Data360 Analyze

 View Only
  • 1.  Performance questions

    Posted 11-17-2021 07:03

    Hi Infogix

    Please can you help with the below performance related questions

    1) As I understand it, Analyze automatically implements a cache of data for each output pin of an Analyze node. So if I have an input file of 1GB in size that I load say using a CSV file loader, and I then connected that to 10 seperate transform nodes, all of which just passed the data on, would i essentially have 11 files all the same in the cache? With a total of 11GB of RAM taken up by this file caching?

    2) Also are files that are written to the temp folder e.g. <Data360Analyze data directory>/data-<port number>/executions stored in the cache?

    3) If i am writing a csv file out to a different location to the temp folder but i want it to be cached do I just write it with a checkpoint node?  And then elsewhere in my graph I can use a seperate checkpoint node (pointing at the same file location) to retrieve from the cache or do I need to connect up to the original checkpoint node?

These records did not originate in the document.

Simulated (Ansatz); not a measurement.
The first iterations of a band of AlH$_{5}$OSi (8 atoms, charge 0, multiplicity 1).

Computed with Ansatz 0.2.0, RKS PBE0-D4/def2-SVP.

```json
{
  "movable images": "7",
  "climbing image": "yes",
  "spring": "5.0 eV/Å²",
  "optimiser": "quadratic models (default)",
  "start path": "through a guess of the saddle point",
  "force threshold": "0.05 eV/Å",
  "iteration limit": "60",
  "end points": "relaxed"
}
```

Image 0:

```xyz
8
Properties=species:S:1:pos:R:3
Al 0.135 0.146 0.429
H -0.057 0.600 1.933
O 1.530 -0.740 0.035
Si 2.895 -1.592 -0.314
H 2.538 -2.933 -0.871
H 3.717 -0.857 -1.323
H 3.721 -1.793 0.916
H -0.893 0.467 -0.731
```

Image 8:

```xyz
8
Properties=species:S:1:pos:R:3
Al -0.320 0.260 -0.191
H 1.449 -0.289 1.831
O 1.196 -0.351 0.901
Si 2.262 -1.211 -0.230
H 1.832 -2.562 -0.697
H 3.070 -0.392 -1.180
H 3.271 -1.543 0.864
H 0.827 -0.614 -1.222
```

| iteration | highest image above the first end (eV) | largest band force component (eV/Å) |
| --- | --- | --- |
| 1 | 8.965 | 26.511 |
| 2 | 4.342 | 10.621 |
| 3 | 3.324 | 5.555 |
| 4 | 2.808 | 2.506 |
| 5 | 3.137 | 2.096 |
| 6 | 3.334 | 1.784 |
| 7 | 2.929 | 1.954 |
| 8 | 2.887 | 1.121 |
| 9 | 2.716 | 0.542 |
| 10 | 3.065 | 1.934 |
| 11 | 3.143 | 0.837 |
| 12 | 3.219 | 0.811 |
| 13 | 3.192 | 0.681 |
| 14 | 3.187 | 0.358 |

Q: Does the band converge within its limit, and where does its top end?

    4) For In-container node execution, how does D3S determine how many nodes to put in one JVM, does it just do as many as it can that are all all connected together (and are Java under the hood). Is the Python node also included in this as under the hood it is Jython?

    thanks

    Scott

     

    thanks

    Scott



  • 2.  RE: Performance questions

    Employee
    Posted 11-17-2021 10:36

    Re 1) The data associated with each output pin of a node is stored in a temporary data file (.brd file). These files are stored on disk, they are not held in-memory so do not consume RAM - but they will consume disk space. The format of a .brd file is not a .csv and there may be some improvement in the stored file size compared with the input .csv file but, essentially, you will be consuming GBs of disk space if a large data file is processed through multiple Transform nodes. The temporary data files generated (implicitly) by the system are purged according to the system's data retention settings that are configured for ad-hoc data flow execution runs and for scheduled executions of data flows. 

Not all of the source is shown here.